Their analysis considered, in particular, the cost of capital (COC) by country, financing structure and interest rate environment to calculate the potential levelized cost of hydrogen (LCOH) of each country and scenario. For this assessment, they used GeoH2, a toll that calculates the locational cost of green hydrogen production, storage, transport, and conversion to meet demand in a specified location. Rotterdam was used as the entry port for the import of hydrogen.

The analysis also took into account 34 hydrogen projects, ranging in size from 3.5 MW to 6.9 GW, that are planned to be operational across seven countries in Africa by 2030. The scenarios were outlined based on the general interest rate and policy environment. Considering “realistic” technical constraints, the scientists also considered hourly solar and wind data to optimize solar PV, onshore wind, battery storage, electrolysis, hydrogen storage and ammonia storage.

“We restricted the analysis to African countries with port access, as landlocked countries would need to negotiate agreements to secure transportation to ports, introducing further complexity and uncertainty,” the research team explained. “Somalia and Libya are excluded due to political instability, and small island states are excluded due to infrastructure and space constraints, resulting in a sample of 31 countries.”

Cost for the least-cost location in each country

Image: Technical University of Munich, nature energy, CC BY 4.0

The analysis showed that, in high-interest scenarios, the lowest LCOH for ammonia exported from Africa would reach €4.9 kg without policy support and €3.8 kg when “fully de-risked” by EU member states. In a low-interest environment, the LCOH was found to be  €4.2 kg and €3.2 kg, respectively.

“Our results also demonstrate the importance of de-risking, which reduces least costs by €1.1 kg and median costs by €3.9 kg,” the academics stressed, noting that also with de-risking, in high-interest rate scenarios, only 2.1% of all studied locations are economically viable for green hydrogen production, with Algeria, Kenya, Mauritania, Morocco and Namibia being pointed out as the only countries where similar prices could be achievable. “In a low interest rate environment, the proportions of locations reaching cost competitiveness without de-risking remains minimal at 0.5%.”

The scientists found that Mauritania is the country with the lower LCOH at $3.8/kg, followed by Algeria with $4.0/kg and Namibia with $4.1/kg. Liberia and Guinea Equatorial were found to have the highest LCOH at $10.2/kg and $10.1/kg, respectively.

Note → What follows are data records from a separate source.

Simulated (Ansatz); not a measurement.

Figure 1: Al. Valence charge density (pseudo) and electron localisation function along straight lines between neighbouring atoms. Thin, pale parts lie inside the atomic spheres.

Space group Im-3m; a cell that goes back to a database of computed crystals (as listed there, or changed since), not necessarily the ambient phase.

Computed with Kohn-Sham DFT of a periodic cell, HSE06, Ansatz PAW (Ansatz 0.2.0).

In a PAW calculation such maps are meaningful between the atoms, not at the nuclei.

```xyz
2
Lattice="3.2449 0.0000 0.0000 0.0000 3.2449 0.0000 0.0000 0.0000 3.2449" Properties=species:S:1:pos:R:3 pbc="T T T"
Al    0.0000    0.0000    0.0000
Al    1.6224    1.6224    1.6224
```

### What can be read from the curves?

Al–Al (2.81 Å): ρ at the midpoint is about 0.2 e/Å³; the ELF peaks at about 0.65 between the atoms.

They insisted on the need to implement de-risking as a main strategy to help the proposed hydrogen projects move forward and said strategic location selection should also be applied to improve the fundamentals of each initiative.

“De-risking reduces the variance of COC across countries,” they concluded. “Whereas in the commercial scenario, COC varies by 15.9 percentage points across countries, this variance reduces to 1.9 percentage points in a de-risked scenario. Hence, de-risking acts as a leveler, bringing green hydrogen costs across different countries much closer together.”

Their findings are available in the paper “Mapping the cost competitiveness of African green hydrogen imports to Europe,” which was recently published in nature energy.